Eastern Europe: Investing in Tough Times

Economic times are tough in Eastern Europe.  The rest of Europe no longer is a growth engine and the Euro crisis hangs over the future.  Russia remains important and Chinese companies are investing more, but not yet enough to drive growth.

However, there are important signs of hope.  For instance, in the first half of 2012, private equity firms raised more money in Central and Eastern Europe than they did all last year.  Indeed, the increase was the greatest since 2008.  Investors obviously expect future growth in the region.

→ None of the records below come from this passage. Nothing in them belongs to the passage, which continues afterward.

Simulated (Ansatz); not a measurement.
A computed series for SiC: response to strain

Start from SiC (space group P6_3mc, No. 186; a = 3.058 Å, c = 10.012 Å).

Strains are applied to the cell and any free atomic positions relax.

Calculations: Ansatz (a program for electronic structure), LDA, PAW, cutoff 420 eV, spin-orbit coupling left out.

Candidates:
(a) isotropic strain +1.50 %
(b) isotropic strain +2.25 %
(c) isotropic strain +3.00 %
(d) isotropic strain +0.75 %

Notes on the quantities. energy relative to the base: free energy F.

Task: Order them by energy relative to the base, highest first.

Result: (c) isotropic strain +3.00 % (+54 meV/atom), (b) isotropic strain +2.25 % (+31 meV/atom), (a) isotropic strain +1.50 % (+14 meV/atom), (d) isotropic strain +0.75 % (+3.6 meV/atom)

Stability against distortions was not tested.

New firms also are prospering.  In 2009, three members of the Carlyle Group left to start Resource Partners.  The new company has made several acquisitions in Poland and Latvia.  Last year the fund almost doubled its resources, so future investments will come.   Founding partner Aleksander Kacprzyk explained:  “In 2009, when everybody was telling us to forget about fundraising, we said, ‘This is the moment to do something.’”

Mark Mobius, who focuses on emerging markets, also sees opportunity.  He pointed to Eastern Europe:  “We are finding a lot of the opportunities there for long-term holdings.”

IT also is becoming bigger business.  Several governments in Central and Eastern Europe are establishing subsidized accelerator programs in Silicon Valley.  And much is happening locally.

For instance, Prague hosts a digital start-up/accelerator space called Node 5 and held two major conferences earlier this year.  Christoph Raethke of VentureVillage explained that he was told by Prague funders that “there was actually enough seed money available locally; quite a few wealthy individuals were pouring cash into the market.”

IT outsourcing in Ukraine has increased dramatically in recent years, up nearly tenfold in a decade, and now tops $1 billion in revenue.  The country produces some 16,000 new IT specialists every year, and the Yanukovych government recently agreed to legislation cancelling the VAT for IT firms and cutting income tax rates on sector employees.  The Financial Times declared that “Looking to the future, the sector has the potential to become a real force for Ukraine’s modernization.”

However, Ukraine is just playing catch-up.  Observed Vladimir Bek of Sigma Ukraine:  “Russia and Belarus already provide extensive preferences for their IT sectors, not only tax preferences, but also support for training development, and changes to customs and labor legislation.”

Even fashion design is expanding in Central and Eastern Europe.  Kamil Szlaga, an analyst for Warsaw-based KBC Securities, opined:  “clothing companies from [the region] have big growth potential.  The region still has room to catch up with Western Europe.  Surely, Russia is their key target.”

Moreover, official numbers understate economic progress in the region.  Economic crisis and government attempts to raise revenue have encouraged growth of the informal “shadow” economy.   No one knows how big it is for sure, but it likely grows as one moves east.  The EU average is thought to be about 19 percent.  Poland’s shadow economy may be 25 percent of GDP.  Bulgaria’s informal sector has been estimated as high as 32 percent of GDP.  Although the authorities work to bring these activities under their control, Charlotte Gueriaux observed in the New Eastern Europe journal:  “For some, during this global crisis, the world shadow markets are for the better, adding jobs and improving the lives of millions of people.”  The best way to move these activities into the light is to remove the structural impediments to entrepreneurship, business development, and job creation that characterize countries once stuck under Soviet rule.

Further economic hardship is inevitable, but there nevertheless are signs of hope throughout the region.  Governments need to adopt budget and regulatory policies designed to let their people most prosper as economic conditions improve.